You can now use ddrescue (or normal dd) to copy the imagefile to a new partition on a new disk. Use the appropriate filesystem checkers (fsck, CHKDSK) to try to fix errors caused by the bad blocks. Be sure to keep the imagefile around. Just in case the filesystem is severely broken, and datacarving tools like testdisk need to to be used on the original image.
  
=== Before kernel 2.6.3, and 2.4.x ===
+
=== Before linux kernel 2.6.3 / 2.4.x ===
 
In 2.6.3 the 'raw device' has been marked obsolete. On later kernels ddrescue will use O_DIRECT on the input to do uncached reads.
 
In 2.6.3 the 'raw device' has been marked obsolete. On later kernels ddrescue will use O_DIRECT on the input to do uncached reads.
  

Revision as of 08:17, 19 February 2009

ddrescure
Maintainer: Antonio Diaz Diaz
OS: Linux
Genre: Disk imaging
License: GPL
Website: ddrescue.html

ddrescue is a raw disk imaging tool that "copies data from one file or block device to another, trying hard to rescue data in case of read errors." The application is developed as part of the GNU project and has written with UNIX/Linux in mind.

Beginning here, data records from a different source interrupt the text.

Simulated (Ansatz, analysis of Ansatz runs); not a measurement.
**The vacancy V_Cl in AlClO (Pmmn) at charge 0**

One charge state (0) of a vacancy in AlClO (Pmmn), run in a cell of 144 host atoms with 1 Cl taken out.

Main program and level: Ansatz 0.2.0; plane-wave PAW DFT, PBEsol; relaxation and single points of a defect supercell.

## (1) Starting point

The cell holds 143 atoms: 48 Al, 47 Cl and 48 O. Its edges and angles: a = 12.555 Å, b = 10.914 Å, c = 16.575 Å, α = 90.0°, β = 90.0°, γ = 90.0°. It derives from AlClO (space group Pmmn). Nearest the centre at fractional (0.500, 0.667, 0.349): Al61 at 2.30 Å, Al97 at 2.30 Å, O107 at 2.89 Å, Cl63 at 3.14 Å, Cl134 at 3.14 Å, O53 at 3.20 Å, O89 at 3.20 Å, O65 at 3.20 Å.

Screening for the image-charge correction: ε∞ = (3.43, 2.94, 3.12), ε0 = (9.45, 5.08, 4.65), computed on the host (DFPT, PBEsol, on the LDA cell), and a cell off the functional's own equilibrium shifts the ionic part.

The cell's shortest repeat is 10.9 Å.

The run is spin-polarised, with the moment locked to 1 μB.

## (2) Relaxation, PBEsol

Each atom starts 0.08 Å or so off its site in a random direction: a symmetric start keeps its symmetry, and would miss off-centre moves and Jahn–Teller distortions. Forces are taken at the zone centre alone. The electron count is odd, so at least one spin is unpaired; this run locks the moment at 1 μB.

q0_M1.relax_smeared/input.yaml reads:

ddrescue and dd_rescue are completely different programs which share no development between them. The two projects are not related in any way except that they both attempt to enhance the standard dd tool and coincidentally chose similar names for their new programs.

From the ddrescue info pages:

GNU ddrescue is a data recovery tool. It copies data from one file or block device (hard disc, cdrom, etc) to another, trying hard to rescue data in case of read errors.

Ddrescue does not truncate the output file if not asked to. So, every time you run it on the same output file, it tries to fill in the gaps.

The basic operation of ddrescue is fully automatic. That is, you don't have to wait for an error, stop the program, read the log, run it in reverse mode, etc.

If you use the logfile feature of ddrescue, the data is rescued very efficiently (only the needed blocks are read). Also you can interrupt the rescue at any time and resume it later at the same point.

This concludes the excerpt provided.